By the end of the month, New Albany-Plain Local School District officials should receive almost $97,000 in revenue from taxes collected on the state's new casinos.

By the end of the month, New Albany-Plain Local School District officials should receive almost $97,000 in revenue from taxes collected on the state's new casinos.

This would be the first time Ohio districts have benefited from the casino tax revenue, but district officials said they were not sure how -- or if -- New Albany-Plain Local would plan for the money in the future.

Gary Gudmundson, spokesman for the Ohio Department of Taxation, said Ohio's school districts would receive casino funds twice each year, on Jan. 31 and Aug. 31.

New Albany-Plain Local's first payment is expected to be $96,915.95, according to the department of taxation website. Interim Treasurer Peg Betts said the first payment equates to $21 per student.

During the Jan. 14 meeting of the district's financial review and reporting committee, Betts said the revenue was not included in the district's most recent five-year forecast, which Ohio law requires school districts to complete prior to Oct. 31 and update between April 1 and May 31 each year.

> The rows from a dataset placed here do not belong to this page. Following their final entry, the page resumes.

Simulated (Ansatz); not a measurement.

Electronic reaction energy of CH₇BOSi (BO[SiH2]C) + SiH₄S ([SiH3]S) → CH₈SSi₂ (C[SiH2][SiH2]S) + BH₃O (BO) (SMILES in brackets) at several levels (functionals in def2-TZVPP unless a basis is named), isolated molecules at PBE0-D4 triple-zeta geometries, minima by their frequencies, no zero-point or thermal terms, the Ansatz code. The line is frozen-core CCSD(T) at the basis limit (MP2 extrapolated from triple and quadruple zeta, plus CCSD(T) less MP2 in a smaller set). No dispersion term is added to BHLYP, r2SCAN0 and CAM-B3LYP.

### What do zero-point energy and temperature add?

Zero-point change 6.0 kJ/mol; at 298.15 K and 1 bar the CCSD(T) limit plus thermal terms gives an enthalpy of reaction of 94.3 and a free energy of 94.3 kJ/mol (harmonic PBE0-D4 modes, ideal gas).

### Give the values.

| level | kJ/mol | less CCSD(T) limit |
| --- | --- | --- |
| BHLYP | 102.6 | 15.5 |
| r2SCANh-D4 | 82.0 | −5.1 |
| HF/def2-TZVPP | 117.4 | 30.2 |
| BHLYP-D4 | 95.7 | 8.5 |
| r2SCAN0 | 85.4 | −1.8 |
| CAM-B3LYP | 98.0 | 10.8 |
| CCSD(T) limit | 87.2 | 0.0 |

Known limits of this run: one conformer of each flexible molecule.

Betts said estimated casino funds were not included because it wasn't clear how much money the casinos would generate.

In addition, Superintendent April Domine said, it is not clear whether the funds will be additional or if they will be considered part of the state's funding for schools.

Ohio Gov. John Kasich is expected on Jan. 31 to release his budget, including his recommendation for school funding, said the governor's spokesman, Rob Nichols.

School board member Mark Ryan, who serves on the FRRC, said it may be difficult to anticipate casino revenue for future financial forecasts.

FRRC member Phil Derrow recommended not planning for the casino money and using any unanticipated revenue to help lengthen levy cycles.

According to the department of taxation, school funds are part of a 33 percent tax on gross casino revenue, which is "the total amount of money exchanged for tokens, chips and tickets at a casino facility, less any winnings paid out to wagerers."

The tax money will be distributed to Ohio counties in the following manner:

* 51 percent to county governments. Counties that contain cities with more than 80,000 people -- which are Akron, Canton, Cincinnati, Cleveland, Columbus, Dayton, Toledo and Youngstown -- will direct 50 percent of the money to the city.

* 34 percent to the student fund, which will be distributed to school districts twice annually. The fund is based on student population by county, Gudmundson said.

* 5 percent to cities that host the casinos: Cincinnati, Cleveland, Columbus and Toledo. The Cincinnati casino is the only one that has not yet opened, according to the Ohio casino website.

* 3 percent to the Ohio Casino Control Commission fund.

* 3 percent to the Ohio State Racing Commission fund.

* 2 percent to a law-enforcement training fund through the Ohio Attorney General's Office.

* 2 percent to a casino gambling and addictions fund.

New bond counsel

In other business Jan. 14, the FRRC learned the district has chosen Squire Sanders of Columbus as bond counsel.

Betts said the district received four letters of interest for the position.

Ryan said Squire Sanders was chosen because it is the top firm in the country and already has experience in New Albany, working with the city of New Albany and the New Albany Community Authority.

Betts said the district has received four requests for qualifications from companies interested in serving as the district's financial adviser.

The companies are: the PFM Group of Cleveland; Fifth Third Bank Securities of Columbus; Robert W. Baird and Co. of Columbus; and Sudsina and Associates of Aurora.

Betts said she anticipates interviews for the advisory position will be completed later this month.